Well after the Vikings had returned from their NFC wild-card victory over the Saints on Sunday, Mike Zimmer said he actually took a minute to stop, recall who else was still in the conference's playoff field — and realized that many of those teams look similar to what the Vikings are doing on offense.

"I was actually up in the defensive room, and I was sitting there trying to remember who is left," the Vikings coach said Monday. "There are a lot of running teams that are in there, so yeah, I think it's different from what a lot of teams are doing. I think it can be effective."

The Vikings' grand plan to revamp their offense in 2019, after a lost 2018 season in which they fired offensive coordinator John DeFilippo with three games to go, revolved around bringing back a fairly traditional strain of the West Coast offense that new assistant head coach Gary Kubiak had used to win as an offensive coordinator under Mike Shanahan in Denver and as a head coach in Houston.

Now, if they want to reach the Super Bowl, they will have to do so by stopping teams with philosophies similar to their own.

Shanahan's influence runs strong through three of the four teams still playing in the NFC, where Kubiak helped shape the Vikings attack that his son, Kyle, will try to stop in the NFC divisional playoffs on Saturday. Kubiak employed both Kyle Shanahan and Packers coach Matt LaFleur in Houston, and Cousins worked with both Shanahans, LaFleur and Rams coach Sean McVay while he was in Washington. The Seahawks — the NFC's other remaining team — also base their offense around West Coast principles with coordinator Brian Schottenheimer.

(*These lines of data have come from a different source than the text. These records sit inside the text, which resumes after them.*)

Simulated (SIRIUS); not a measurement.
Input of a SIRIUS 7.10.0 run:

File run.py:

The schemes have followed different strains — the Vikings' approach hews closer to the one the 49ers used in the 1980s and the Broncos in the 1990s, while Kyle Shanahan's current scheme evolved from his time with Robert Griffin III in Washington and Matt Ryan in Atlanta and features lots of pre-snap motion and creative uses for his skill players — but there are some notable similarities between the Vikings and their opponent this weekend.

Flush with fullbacks

The 49ers and Vikings, according to Sharp Football Stats, are two of only four teams in the NFL who have three receivers on the field less than 60% of the time; another (Baltimore) is the top seed in the AFC playoffs. Their fullbacks — Kyle Juszczyk of the 49ers and C.J. Ham — are on the field more than any others in the league.

"The one thing about when you have two backs in the game, for instance, like C.J. or these guys — [the 49ers] have the same basic thing," Zimmer said. "They put the fullback out wide and now they open up the formation and they try to get a matchup with a corner or a linebacker. Really, might be in two backs or backs in protections, now it's one back and it's zone read, could be whatever, so there's a lot of variables to it where you can move players and different positions. It all kind of started way back with Bill Walsh in San Francisco and Mike Shanahan and now Kyle [Shanahan] and Gary [Kubiak] and these guys."

Despite all the shared history between the coaches, and the common influences that inform their schemes, Kyle Shanahan doesn't necessarily accept the premise that the 49ers and Vikings (and the Packers, for that matter) are offensive cousins.

"They're all so different," said Kyle Shanahan, who was born in Minnesota in 1979 while his father was a Gophers assistant coach. "If you call plays like we do, verbiage-wise, I guess it's considered West Coast. I did a little bit more of that when I was with [Jon] Gruden, when I went to be with [Gary] Kubiak. He ran more of my dad's offense than they did in Denver, which originated from San Francisco and the verbiage, but you change it based off teams you're going against, and fronts you're going against. I have a hard time, always, when people try to categorize our offense as something. There's a foundation to what we believe in, but at least for me personally, our offense is totally predicated on what we're going against."

Close quarters

Kyle Shanahan was Washington's offensive coordinator when the team took Cousins in the fourth round of the 2012 draft; he had moved on by the time Cousins became a full-time starter in 2015. At one point, conventional thinking around the NFL had the two reuniting in San Francisco once Cousins left Washington. Instead, the 49ers traded for Jimmy Garoppolo and Cousins ended up in Minnesota.

The Vikings cut Cousins' passing attempts by an average of eight per game this season.

"They don't throw it as much, which has made them tougher to beat and a better team," Shanahan said on Tuesday.

As for the idea that the team can't win big with Cousins, though, Shanahan said, "I just laugh at it.

"Kirk's won plenty of big games. I just watch how people look on tape, and I go with how good they look, not what their record is on Monday night.''

On Saturday, as Cousins tries to win his second playoff game, he'll have to beat a coach that knows him as well as anyone. The Vikings' path to the Super Bowl could have him trying to get past two of his former coaches.

Whatever challenge all that familiarity presents will have to be overcome through nuance.

"It's just individual wrinkles to plays — make something look like it did the week before, the year before, and then do something different," Cousins said. "That cat-and-mouse game will be going on as long as there's football."